Disentangling Polysemantic Neurons with a Null-Calibrated Polysemanticity Index and Causal Patch Interventions
This work addresses the challenge of interpreting complex neural networks for researchers in mechanistic interpretability, though it is incremental as it builds on existing metrics and methods.
The authors tackled the problem of polysemantic neurons in neural networks by introducing the Polysemanticity Index (PSI), a null-calibrated metric that quantifies when neuron activations decompose into distinct semantic clusters, and validated it on a pretrained ResNet-50 with Tiny-ImageNet, showing that later layers have substantially higher PSI than earlier layers and that causal patch interventions increased target-neuron activation significantly more than controls.
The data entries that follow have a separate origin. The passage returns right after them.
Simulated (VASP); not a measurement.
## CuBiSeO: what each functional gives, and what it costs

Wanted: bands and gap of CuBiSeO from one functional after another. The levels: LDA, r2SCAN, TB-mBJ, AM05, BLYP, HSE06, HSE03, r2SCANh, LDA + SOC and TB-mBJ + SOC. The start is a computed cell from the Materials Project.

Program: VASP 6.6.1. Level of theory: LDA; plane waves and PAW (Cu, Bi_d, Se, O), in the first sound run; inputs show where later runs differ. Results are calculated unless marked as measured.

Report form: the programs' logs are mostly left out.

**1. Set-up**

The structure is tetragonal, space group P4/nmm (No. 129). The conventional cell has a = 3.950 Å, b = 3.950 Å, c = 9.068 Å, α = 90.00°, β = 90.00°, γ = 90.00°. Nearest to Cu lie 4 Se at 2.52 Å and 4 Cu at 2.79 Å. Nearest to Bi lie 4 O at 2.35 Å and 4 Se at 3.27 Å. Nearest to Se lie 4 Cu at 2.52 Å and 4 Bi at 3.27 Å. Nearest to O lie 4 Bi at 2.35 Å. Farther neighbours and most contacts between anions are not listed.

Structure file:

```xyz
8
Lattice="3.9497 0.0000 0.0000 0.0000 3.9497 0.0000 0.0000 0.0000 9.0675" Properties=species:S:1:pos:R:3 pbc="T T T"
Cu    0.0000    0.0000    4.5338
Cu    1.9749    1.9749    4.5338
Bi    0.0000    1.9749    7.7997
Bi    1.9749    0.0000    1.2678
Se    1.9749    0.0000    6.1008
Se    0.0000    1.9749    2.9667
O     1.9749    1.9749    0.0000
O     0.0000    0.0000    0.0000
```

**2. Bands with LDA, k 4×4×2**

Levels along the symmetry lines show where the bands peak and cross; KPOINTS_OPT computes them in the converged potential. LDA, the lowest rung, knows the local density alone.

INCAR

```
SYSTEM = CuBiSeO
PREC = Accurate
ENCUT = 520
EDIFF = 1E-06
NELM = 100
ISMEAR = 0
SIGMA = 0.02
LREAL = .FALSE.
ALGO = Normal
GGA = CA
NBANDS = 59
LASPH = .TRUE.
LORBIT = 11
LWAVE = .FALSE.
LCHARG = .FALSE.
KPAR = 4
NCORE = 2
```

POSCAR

Neural networks often contain polysemantic neurons that respond to multiple, sometimes unrelated, features, complicating mechanistic interpretability. We introduce the Polysemanticity Index (PSI), a null-calibrated metric that quantifies when a neuron's top activations decompose into semantically distinct clusters. PSI multiplies three independently calibrated components: geometric cluster quality (S), alignment to labeled categories (Q), and open-vocabulary semantic distinctness via CLIP (D). On a pretrained ResNet-50 evaluated with Tiny-ImageNet images, PSI identifies neurons whose activation sets split into coherent, nameable prototypes, and reveals strong depth trends: later layers exhibit substantially higher PSI than earlier layers. We validate our approach with robustness checks (varying hyperparameters, random seeds, and cross-encoder text heads), breadth analyses (comparing class-only vs. open-vocabulary concepts), and causal patch-swap interventions. In particular, aligned patch replacements increase target-neuron activation significantly more than non-aligned, random, shuffled-position, or ablate-elsewhere controls. PSI thus offers a principled and practical lever for discovering, quantifying, and studying polysemantic units in neural networks.